3. The assessee did not feel satisfied and filed two appeals before the Sales Tax Tribunal. One of the points urged on behalf of the assessee was that it was neither a manufacturer nor an importer of brass scrap, and therefore, the sale of brass scrap by it was not liable to tax. It only purchased brass utensils which were of the utility and sold them to the manufacturers or other intermediaries. This act could not be called collecting within the meaning of the term manufacturing. The assessee raised some other points as well which are not relevant in connection with these revisions. The Tribunal held that the sale of brass scrap by the appellant was not taxable as he could not be considered to be a manufacturer. Other pleas of the appellant were not accepted. In the result, the two appeals were allowed partly and the demands of sales tax were reduced.
4. The Commissioner, Sales Tax, filed these revisions. The question of law for consideration in these revisions is whether on the facts and circumstances of the case, the assessee was not covered under the definition of 'manufacture' as contained in Clause (e-1) of Section 2 of the Act.
5. The learned Standing Counsel has urged that the definition of the term 'manufacturer' is a wide one and 'collecting' is also to be deemed 'manufacture' the act of the assessee in collecting old and condemned utensils from his customers could squarely fall within the definition of the term 'manufacture' and the assessee would be deemed to be a manufacturer in relation to sale of old and condemned utensils.
6. The definition of the term 'manufacture' reads :
(e-1) 'manufacture' means producing, making, mining, collecting, extracting, altering, ornamenting, finishing or otherwise processing, treating or adapting any goods; but does not include such manufacture or manufacturing processes as may be prescribed.
7. The term 'manufacturer' has been defined thus, in Clause (ee) of Section 2 of the Act:
(ee) 'manufacturer', in relation to any goods means the dealer who makes the first sale of such goods in the State after their manufacture.
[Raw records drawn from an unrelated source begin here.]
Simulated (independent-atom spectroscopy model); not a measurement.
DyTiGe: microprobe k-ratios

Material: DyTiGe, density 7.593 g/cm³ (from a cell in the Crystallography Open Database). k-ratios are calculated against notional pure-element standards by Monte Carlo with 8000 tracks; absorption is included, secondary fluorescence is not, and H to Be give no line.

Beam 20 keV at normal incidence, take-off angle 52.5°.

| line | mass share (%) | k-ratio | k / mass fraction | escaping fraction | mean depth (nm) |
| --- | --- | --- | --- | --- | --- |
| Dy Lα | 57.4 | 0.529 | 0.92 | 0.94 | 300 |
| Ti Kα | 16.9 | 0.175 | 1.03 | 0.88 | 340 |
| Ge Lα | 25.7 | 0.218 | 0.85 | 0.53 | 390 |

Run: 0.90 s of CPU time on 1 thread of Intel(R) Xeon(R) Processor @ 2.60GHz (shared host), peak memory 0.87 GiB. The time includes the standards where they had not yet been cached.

8. In his judgment the appellate authority observed that the appellant had admitted that it purchased old utensils and made them into scrap and then sold that scrap. The correctness of this observation was challenged by the learned counsel for the assessee, and therefore, the learned Standing Counsel was directed to obtain the relevant records from the sales tax authorities. The learned Standing Counsel has submitted that only the record for the assessment year 1975-76 has come and in that record there is no statement of the dealer to the effect that it converted old utensils into scrap and thereafter sold the same. The learned Standing Counsel has further urged that the record for the assessment year 1976-77 has not been received on account of some confusion. The Tribunal did not say in its judgment that the assessee was turning old condemned brass utensils into scrap and thereafter selling the same. It merely said that the assessee purchased old and condemned utensils from his customers while selling utensils to them and sold those old, condemned utensils to the manufacturers or intermediaries. Thus, the position remains that the assessee was selling old and condemned utensils in that very form in which it received them from its customers against sale of utensils.
9. The dictionary meaning of the word 'manufacture' is to transform or fashion raw materials into a changed form for use. A new and different article must emerge having a distinctive name, character or use. But in the Act the term 'manufacture' has been given an artificially extended meaning which is much wider than the common notion of the word 'manufacture'.
10. The term 'manufacture' has been defined in Section 2(17) of the Bombay Sales Tax Act. The definition has striking similarity with the definition in Section 2(e-l) of the Act except that words mining, collecting, do not appear in it.
11. The Bombay High Court considered the definition of the term 'manufacture' in Section 2(17) of the Bombay Sales Tax Act in the case, Commissioner of Sales Tax v. Dunken Coffee Manufacturing Co.  35 STC 493, and observed thus:
The various activities enumerated in the definition, namely, producing, making, extracting, altering, ornamenting, finishing or otherwise processing, treating or adapting, have been specifically mentioned, lest any contention might arise that one or the other of them would not, in ordinary parlance and according to the ordinary notions, constitute manufacture. Each of these activities, however, before it can amount to manufacture must result in a commodity commercially different from the commodity or commodities to which the activity was applied.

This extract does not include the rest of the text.